Writer/director Christophe Honore and composer Alex Beaupain
continue to reinvent the movie musical with "Beloved," a companion
piece to their "Love Songs" (2008). No one else in the world is doing
what they're doing. They may not be great artists, but they are certainly good
ones. When they're at their best, they produce cinema moments that are nothing
short of sublime.
In "Beloved" there also is the added delight of
seeing the real-life mother-and-daughter team of Catherine Deneuve and Chiara
Mastroianni (shown here) on screen together for what I think is the first time -- and
playing a mother and daughter! Masterful casting.
One can't help but think of Marcello Mastroianni either
(Chiara's late father), who seems to be lurking around every corner -- and
through him, of course, Federico Fellini. And it gets better. The man playing
Chiara's father is none other than Milos Forman. Yes, THE Milos Forman
("Amadeus"). The casting is almost too inspired. It threatens to
drown the film in nostalgia for the halcyon days of European cinema.

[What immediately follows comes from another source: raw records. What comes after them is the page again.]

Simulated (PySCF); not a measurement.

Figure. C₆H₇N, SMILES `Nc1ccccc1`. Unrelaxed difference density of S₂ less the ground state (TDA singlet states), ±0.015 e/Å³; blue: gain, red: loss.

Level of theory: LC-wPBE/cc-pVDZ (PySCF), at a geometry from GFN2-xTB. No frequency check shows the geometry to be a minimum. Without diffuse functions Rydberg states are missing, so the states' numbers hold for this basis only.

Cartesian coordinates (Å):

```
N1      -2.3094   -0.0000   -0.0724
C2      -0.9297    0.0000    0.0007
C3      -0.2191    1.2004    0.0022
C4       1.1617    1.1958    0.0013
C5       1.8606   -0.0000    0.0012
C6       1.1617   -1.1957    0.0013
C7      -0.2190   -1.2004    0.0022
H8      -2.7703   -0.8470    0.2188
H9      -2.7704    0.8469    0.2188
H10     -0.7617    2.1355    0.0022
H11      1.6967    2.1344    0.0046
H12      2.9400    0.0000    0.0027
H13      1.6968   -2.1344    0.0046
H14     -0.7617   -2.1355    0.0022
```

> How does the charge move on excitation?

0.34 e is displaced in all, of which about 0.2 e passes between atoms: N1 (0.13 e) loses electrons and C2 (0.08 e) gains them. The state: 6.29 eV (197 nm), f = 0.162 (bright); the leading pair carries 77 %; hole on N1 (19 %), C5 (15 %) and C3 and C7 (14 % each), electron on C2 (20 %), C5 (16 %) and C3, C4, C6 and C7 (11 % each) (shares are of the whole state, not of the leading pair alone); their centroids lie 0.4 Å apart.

Representing young Europe are, in addition to Mastroianni,
Louis Garrel and Ludivine Sagnier. Sagnier plays the main character in her youth: a prostitute
in 1960s Paris who falls in love with and marries a Czech doctor. In her later
years, she's played by a still-randy Deneuve. Forman (who in real life is
Czech) plays the Czech doctor in his later years. Mastroianni plays their
daughter.
Garrel plays Mastroianni's on-and-off boyfriend.
Moving things in a really different direction (and bringing
America into the mix) is an American played by Paul Schneider, a gay man who
has a boundary-breaking hard-to-define romance of sorts with Mastroianni.
I know what you're thinking: too many characters. It's true. The film does get overblown with
confusing inter-relationships, and I haven't even explained all of them. The film is also not edited well and too long (2 hours and
10 minutes).
"Beloved" is a musical kaleidoscope of love. At times,
it's a sloppy mess. But at times it beautifully captures 21st-century love, in
all its shape-shifting glory. Name one interesting person in a big city today
who has a standard relationship that perfectly fits into the box of
marital fidelity or even sexual orientation. I'm a gay man, and my greatest
loves in the 21st century have been with either single straight men or married
straight women. Complexities abound.
As I was just remarking in a review of Oliver Stone's
"Savages," the human species is evolving at lightning speed. We're
reinventing love in a fearless and exhilarating way. Honore revels in this and
throws us into the euphoric thrum of it all. But it's
not all glee. One character commits suicide. The breakdown of sexual
orientation and bourgeois forms of relationship comes at a price. It can be
profoundly disconcerting. When you love someone outside your sexual orientation, you go home alone most of the time -- both of you. Both of you know that
you're loved, but you don't have each other to hold onto in bed.
Making it even more complicated, the person who IS in your
bed knows your real love is someone else. Radical forms of love are not for the
weak.
It is flawed, but "Beloved" is also a wonder: a
joyful but conflicted embrace of the future.
Did I mention the music of "Beloved"? At times it is exquisite.